Computerworld

Cyber security centres warn of RATs, ’katz

Australian Cyber Security Centre works with counterparts to highlight common hacking tools

The Australian Cyber Security Centre has worked with its equivalents in Canada, New Zealand, the UK and the United States to produce a report highlighting countermeasures for some of the most common threats faced by enterprises and governments.

The ACSC worked with the Canadian Centre for Cyber Security (CCCS), the New Zealand National Cyber Security Centre (NZ NCSC), the UK National Cyber Security Centre (UK NCSC) and the US National Cybersecurity and Communications Integration Center (NCCIC) on the report, which focuses on publicly available hacking tools.

The report covers popular remote access tools (RATS) Adwind and JBiFrost, the China Chopper web shell, Mimikatz, which can be used to obtain Windows credentials, lateral movement tool PowerShell Empire, and HTran, which can be used to obfuscate command and control communications.

“Experience from the authors shows that, while cyber actors continue to develop their capabilities, they are not abandoning common or established Tools, Techniques and Procedures (TTPs),” the report states. “Even more sophisticated groups will use publicly available tools and take advantage of basic security flaws to achieve their objectives.”

“Reports like this demonstrate our ability to pull together cyber security experts from across the globe, to give people a better understanding of what’s out there and how they can better defend their networks,” ACSC head Alastair MacGibbon said.

“Tools and techniques for exploiting networks and the data they hold are by no means limited for use by nation states or criminals on the dark web.”

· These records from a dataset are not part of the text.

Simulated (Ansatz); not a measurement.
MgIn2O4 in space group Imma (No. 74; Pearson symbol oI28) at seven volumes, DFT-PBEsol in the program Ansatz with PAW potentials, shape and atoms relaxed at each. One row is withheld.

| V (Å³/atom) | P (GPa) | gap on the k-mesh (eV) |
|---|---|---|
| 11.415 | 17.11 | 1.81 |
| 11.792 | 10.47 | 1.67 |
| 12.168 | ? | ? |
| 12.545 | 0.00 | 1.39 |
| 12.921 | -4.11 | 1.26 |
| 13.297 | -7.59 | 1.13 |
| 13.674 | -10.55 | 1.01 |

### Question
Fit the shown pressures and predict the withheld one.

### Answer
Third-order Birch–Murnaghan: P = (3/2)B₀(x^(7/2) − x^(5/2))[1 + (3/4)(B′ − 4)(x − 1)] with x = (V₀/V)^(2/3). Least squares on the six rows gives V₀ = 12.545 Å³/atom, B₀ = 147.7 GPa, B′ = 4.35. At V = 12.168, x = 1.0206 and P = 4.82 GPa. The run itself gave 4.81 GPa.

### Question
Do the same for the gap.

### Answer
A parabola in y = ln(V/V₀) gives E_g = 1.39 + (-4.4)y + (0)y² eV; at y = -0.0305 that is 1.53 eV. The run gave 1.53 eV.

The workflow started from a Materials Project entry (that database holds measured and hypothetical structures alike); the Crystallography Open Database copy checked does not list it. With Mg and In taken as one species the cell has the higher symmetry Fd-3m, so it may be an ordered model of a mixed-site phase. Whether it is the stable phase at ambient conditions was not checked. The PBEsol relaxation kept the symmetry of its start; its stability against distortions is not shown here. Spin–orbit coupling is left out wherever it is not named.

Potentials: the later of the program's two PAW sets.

“Hacking tools that provide a variety of functions are widely and freely available for use by everyone from skilled penetration testers, state actors and organised criminals, through to amateur hackers,” MacGibbon added.

Last year the ACSC’s parent agency, the Australian Signals Directorate (ASD), released an updated list of essential mitigation strategies that it says can counter the most common security threats.

The ‘Essential Eight’ is targeted at government agencies but also applicable to businesses. In comprises application whitelisting, application patching, locking down Microsoft Office macro settings, application hardening, restricting administrative privileges, patching operating systems, the use of multi-factor authentication, and daily backups.